This came up while thinking about Thread sanitizer warnings after using parallel std::for_each.
Algorithms like std::for_each
with parallel execution policies can execute code in worker threads created by the implementation. Do these threads synchronize with the call and return of for_each
by the calling thread, or something to that effect? Common sense seems to suggest that they should, but I can't find a guarantee in the C++20 standard.
Consider the following simple example (try on godbolt):
#include <algorithm>
#include <execution>
#include <iostream>
void increment(int &a) {
a++;
}
int main(void) {
constexpr size_t n = 1000;
static int arr[n];
arr[0] = 3;
std::for_each(std::execution::par, arr, arr+n, increment);
std::cout << arr[0] << std::endl;
return 0;
}
This is intended to always output 4
.
The implementation may call increment(arr[0])

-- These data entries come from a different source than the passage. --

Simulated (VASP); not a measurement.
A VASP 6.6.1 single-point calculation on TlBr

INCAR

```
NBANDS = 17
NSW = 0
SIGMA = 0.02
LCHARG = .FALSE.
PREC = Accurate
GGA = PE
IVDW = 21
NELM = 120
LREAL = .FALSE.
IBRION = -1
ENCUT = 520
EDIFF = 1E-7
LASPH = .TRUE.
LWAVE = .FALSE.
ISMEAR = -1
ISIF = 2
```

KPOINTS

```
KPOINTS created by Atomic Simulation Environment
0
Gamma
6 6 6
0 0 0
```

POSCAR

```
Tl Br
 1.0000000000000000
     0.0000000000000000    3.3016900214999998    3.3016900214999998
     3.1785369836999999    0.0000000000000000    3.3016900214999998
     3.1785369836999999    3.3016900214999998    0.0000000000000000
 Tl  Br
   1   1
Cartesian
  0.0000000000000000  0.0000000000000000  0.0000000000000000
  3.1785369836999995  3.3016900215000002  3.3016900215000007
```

in another thread, which does arr[0]++
. Does the store arr[0] = 3
in the main thread happen before arr[0]++
in the sense of intro.races p10? Likewise, does arr[0]++
happen before the load of arr[0]
in std::cout << arr[0]
? I would naively expect that they should, but I can't see any way to prove it. algorithms.parallel doesn't seem to contain anything about synchronization with surrounding code.
If not, then the example contains data races and its behavior is undefined. This would make it rather difficult to use std::execution::par
correctly, and I would wonder if it is a defect.
Without such a guarantee, the implementation could conceivably do something like the following:
std::atomic<int *> work = nullptr;
void do_work() {
int *p;
while (!(p = work.load(std::memory_order_relaxed)))
std::this_thread::yield();
(*p)++;
}
// started at program startup
std::thread worker_thread(do_work);
int main() {
// ...
arr[0] = 3;
// for_each does the following:
work.store(&arr[0], std::memory_order_relaxed);
worker_thread.join();
// ...
}
If it did then we really would have a data race.